Multiplications with Convolution & FFT

Posted by StuffonmyMind on January 4, 2026

I have been revisiting a lot of concepts related to FFTs and convolutions recently as part of my coursework, and interestingly, I ran into something so fundamental that I surprisingly hadn’t encountered before. It’s the convolution theorem, which says that the convolution of two functions (or signals) is the product of their Fourier transforms. So, convolution in the time domain is the same as multiplication in the frequency domain, which means we can use this for something as basic as calculating the product of two random integers, rather than the repeated addition method we are taught in school.

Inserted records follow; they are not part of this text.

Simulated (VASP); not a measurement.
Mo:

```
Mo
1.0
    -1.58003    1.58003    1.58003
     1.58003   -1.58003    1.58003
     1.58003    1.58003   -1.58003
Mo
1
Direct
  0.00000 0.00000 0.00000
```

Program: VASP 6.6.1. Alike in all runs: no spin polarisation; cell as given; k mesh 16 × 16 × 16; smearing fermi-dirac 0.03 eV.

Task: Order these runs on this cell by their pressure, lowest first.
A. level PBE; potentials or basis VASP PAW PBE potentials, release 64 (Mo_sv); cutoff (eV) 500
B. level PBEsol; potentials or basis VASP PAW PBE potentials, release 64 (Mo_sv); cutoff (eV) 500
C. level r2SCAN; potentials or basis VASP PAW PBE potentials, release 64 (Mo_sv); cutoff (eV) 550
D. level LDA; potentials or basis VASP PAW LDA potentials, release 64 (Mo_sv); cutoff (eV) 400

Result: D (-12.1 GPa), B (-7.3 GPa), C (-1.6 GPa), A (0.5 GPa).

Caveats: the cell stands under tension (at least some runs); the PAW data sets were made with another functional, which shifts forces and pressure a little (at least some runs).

This is how we are taught to multiply with pen and paper if we want multiply 23 by 17:

23 x 17
23 + 23 + 23 + ... 17 times

23
x 17
-----
1 6 1
2 3 
-----
391

We can write this in Python like this:

def multiply_by_add(a, b):
    if a == 0 or b == 0:
        return 0
    
    # Convert to strings to access digits
    str_a = str(a)
    str_b = str(b)
    len_a = len(str_a)
    len_b = len(str_b)
    
    # Result array - maximum length is len_a + len_b
    result = [0] * (len_a + len_b)
    
    # Multiply each digit of b with each digit of a
    for i in range(len_b - 1, -1, -1):
        digit_b = int(str_b[i])
        
        for j in range(len_a - 1, -1, -1):
            digit_a = int(str_a[j])
            
            # Multiply two single digits using repeated addition
            product = 0
            for _ in range(digit_b):
                product += digit_a
            
            # Position in result array
            pos = (len_b - 1 - i) + (len_a - 1 - j)
            
            # Add product to current position
            result[pos] += product
    
    # Handle carries
    carry = 0
    for i in range(len(result)):
        total = result[i] + carry
        result[i] = total % 10
        carry = total // 10
    
    # Remove leading zeros
    while len(result) > 1 and result[-1] == 0:
        result.pop()
    
    # Convert to integer
    return int(''.join(map(str, result[::-1])))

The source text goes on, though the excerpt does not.